Reliance Jio and Bharti Airtel have both quietly raised tariffs, not through a headline hike but by tinkering their entry-level plans, removing the lowest packs and pushing customers to higher-priced recharges. Jio took the lead last month by discontinuing its Rs 249 plan that offered 1 GB per day for 28 days. The new base plan now starts at Rs 299, with 1.5 GB per day. Airtel followed within days, scrapping its own Rs 249 pack that gave 1 GB per day for 24 days, repositioning its entry-level offerings closer to the Rs 299-319 range. On the surface, this may look like a minor adjustment, but the implications are significant. For subscribers, this means paying 17-20% more per month for basic access. The option of low-cost, short-duration data packs is gone, leaving budget-conscious users with little choice but to spend more. For the operators, it is a clever way to lift average revenue per user (Arpu) without officially announcing a hike. This also prepares the ground for the next full-fledged tariff increase—the last headline hike happened in 2024.

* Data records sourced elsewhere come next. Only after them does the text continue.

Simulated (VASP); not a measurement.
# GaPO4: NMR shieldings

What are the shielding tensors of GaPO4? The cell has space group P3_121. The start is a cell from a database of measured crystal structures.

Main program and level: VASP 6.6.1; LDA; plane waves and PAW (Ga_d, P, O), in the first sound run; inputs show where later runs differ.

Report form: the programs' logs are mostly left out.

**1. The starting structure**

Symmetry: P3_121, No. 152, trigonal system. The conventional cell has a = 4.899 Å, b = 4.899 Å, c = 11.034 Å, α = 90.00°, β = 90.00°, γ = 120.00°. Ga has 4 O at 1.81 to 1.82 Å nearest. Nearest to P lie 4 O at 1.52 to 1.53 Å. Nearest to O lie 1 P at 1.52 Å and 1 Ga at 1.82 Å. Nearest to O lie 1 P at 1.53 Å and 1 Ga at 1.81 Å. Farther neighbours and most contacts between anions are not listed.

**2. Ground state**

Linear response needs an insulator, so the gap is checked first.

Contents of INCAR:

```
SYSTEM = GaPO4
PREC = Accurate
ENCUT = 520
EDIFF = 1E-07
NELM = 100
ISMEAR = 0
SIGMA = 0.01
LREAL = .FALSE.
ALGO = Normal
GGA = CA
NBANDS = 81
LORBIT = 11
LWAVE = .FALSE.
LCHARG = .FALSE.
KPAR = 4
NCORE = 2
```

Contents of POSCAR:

Subscriber growth has plateaued

To understand why operators are pushing tariffs upward, the bigger picture needs to be understood. For years, growth in telecom came from adding new subscribers. Airtel, for instance, saw high single- to double-digit subscriber growth until 2018, even as its revenues expanded steadily. Then Jio entered in 2016, upended the industry with rock-bottom pricing, and grabbed share from incumbents. Airtel’s growth slowed, Vodafone Idea went into decline, and the overall industry shrank for a while. But since 2020, the picture has changed. Airtel’s revenues have rebounded strongly despite subscriber losses. Jio, too, continues to grow, though at a slower pace now that the low-hanging fruit is gone. Vodafone Idea, meanwhile, has kept losing ground, but even its decline is tapering. At the industry level, the subscriber base has essentially plateaued since 2017. Jio and Airtel cannot expand much further by poaching from weaker players because there are hardly any left to acquire.

This is the crux of the problem. With subscriber growth largely exhausted, the only lever operators have left to grow revenues is tariff hikes. The question, however, is whether most consumers can actually afford it. According to the household expenditure survey data for FY24, on average, only 5.2% of household spending goes to consumer services (excluding conveyance), which includes telecom. This translates to just Rs 216 per month in rural areas and Rs 400 in urban areas.

The affordability challenge

The gap between what operators want and what consumers can afford is starkly visible in usage patterns. For instance, Vodafone Idea’s Arpu is Rs 177, but its prepaid Arpu is only Rs 166, far below the cost of a full monthly plan. Many users recharge for shorter validity or lower data allowances because they simply cannot stretch their budgets. They are already consuming telecom services at the edge of affordability. This is where the risk lies for operators. Tariff hikes may be essential for their business models, but if they push too hard consumers will respond by cutting back. They may reduce data usage, downgrade to minimal recharges, or drop secondary SIMs altogether. The result could be that revenues do not rise as much as expected, or worse, they could even fall. If operators misjudge the fine balance, tariff hikes may end up hurting rather than helping their long-term revenues.